I’m not the kind of person who likes to be the centre of attention.
I’m the modest, quiet sort. I have a few deep-seated confidence issues so I get a little nervous around large groups of people. I don’t like to be looked at and I definitely hate cameras.
So walking the streets of London in a Power Ranger costume was not the best idea in the world. Or was it?
One of my many hobbies is building costumes. I do all sorts of things, but my favourite is Power Ranger and Super Sentai suits. It’s just something that started about ten years ago. I’ve always loved the Power Rangers, and one day I simply decided to have a go at making a suit for myself.
It wasn’t easy. In fact, it took a couple years of trying for me to get the basics down right. There was a lot to learn, and even when I knew what I was doing, doing it well was a different thing altogether.
Anyway, I’ve gotten pretty good over the years. In many ways I don’t see my Power Ranger suits as ‘costumes’ in the popular sense of the word. For me they’re more of an expression of something deep inside; they’re not based on any existing design or theme, rather an image of the hero I imagined myself to be when I was little.
The designs are very personal, subtly influenced by my hopes and aspirations. They’re always black. It’s remarkable how they’ve changed over the years. They’ve grown with me, and reflect my changing tastes and skill.

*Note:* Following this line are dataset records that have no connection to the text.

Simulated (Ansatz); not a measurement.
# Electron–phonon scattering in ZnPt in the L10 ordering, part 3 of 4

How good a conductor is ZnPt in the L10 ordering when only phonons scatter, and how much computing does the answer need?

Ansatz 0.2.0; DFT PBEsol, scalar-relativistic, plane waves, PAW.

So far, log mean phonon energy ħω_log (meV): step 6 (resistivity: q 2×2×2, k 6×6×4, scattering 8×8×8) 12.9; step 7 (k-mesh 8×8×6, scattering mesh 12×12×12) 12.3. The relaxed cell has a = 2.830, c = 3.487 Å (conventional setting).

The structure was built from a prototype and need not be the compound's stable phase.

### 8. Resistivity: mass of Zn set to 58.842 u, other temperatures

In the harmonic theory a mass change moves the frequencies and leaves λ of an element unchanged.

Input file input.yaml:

I also make suits for my friends, and again, I put a lot of thought into the designs and try to tailor them to the individual. Or sometimes if I’m feeling experimental I’ll just throw a load of ideas out and see what sticks!
Anyway, back to London.
A few weeks ago, I heard that the original cast of Power Rangers was going to be in the UK for the MCM Expo. I was with my two buddies, and we sort of threw around the idea of going to see them in our suits. At first I wasn’t sure we could either afford it or pull it off. Even if we got there, I wasn’t sure our suits would stand up to being worn all day.
So we all pulled together, and although I was working until the eleventh hour, the suits got made and tickets were bought. We met at the train station at 6:30am, and we wore our suits under our clothes. I rather like trains, so I enjoyed the ride up. At Reading, Damian decided to remove his clothes and go full Ranger after a pretty girl walked past dressed in nought but furry leggings. I followed suit, with some serious misgivings. I figured we’d be laughed at, or worse, feel embarrassed. With rare exception, I’ve never worn these suits in public, certainly not on a crowded train.
But before we’d completed our transformation, we drew a little bit of a crowd. The people on the train were very curious to say the least. We spent a while talking to a nice family about how we’d made the costumes and why we were wearing them. The adults were polite and respectful, as were the children, who lined up to have photos with us.
The same sort of thing happened all day long, most notably outside of the Monument, which we had climbed for the chance to gaze over the city from 200 feet up. As we left, a crowd quickly formed. We even posed for a few pictures on the Underground! The police were very funny – we were honked at and waved at as they drove by, and we spoke to two officers for a long while about all sorts of geeky things.
I’m totally amazed at the reception. The people of London were lovely. We weren’t hassled or jeered at, not once.
Our destination was the Expo itself, and when we got there we immediately blended in. Thousands upon thousands of people all gather in costumes that they’ve made. The creativity and dedication blows my mind – it’s a great experience just seeing these people. Everyone is so friendly, too, and you feel like you can approach anyone at all and start talking like you’re old friends.
I finally got to meet my inspiration – Walter Jones, otherwise known as Zack the Black Ranger. He was a true gentleman, and I have no regrets about waiting more than twenty years to meet him.
In these cynical modern times, we can look back and see how Power Rangers was made. We can see behind the curtain, and for some that’s taken the shine off. We know it was a cheap production, we know the dialogue was corny and ridiculous. But at the time I was in love – I’d never seen anything like it before, and the earnest nature of the show instilled in me a set of values – the importance of teamwork and courage – that I still draw on today. Those guys were and still are my heroes, and the Power Rangers will always have a special place in my heart.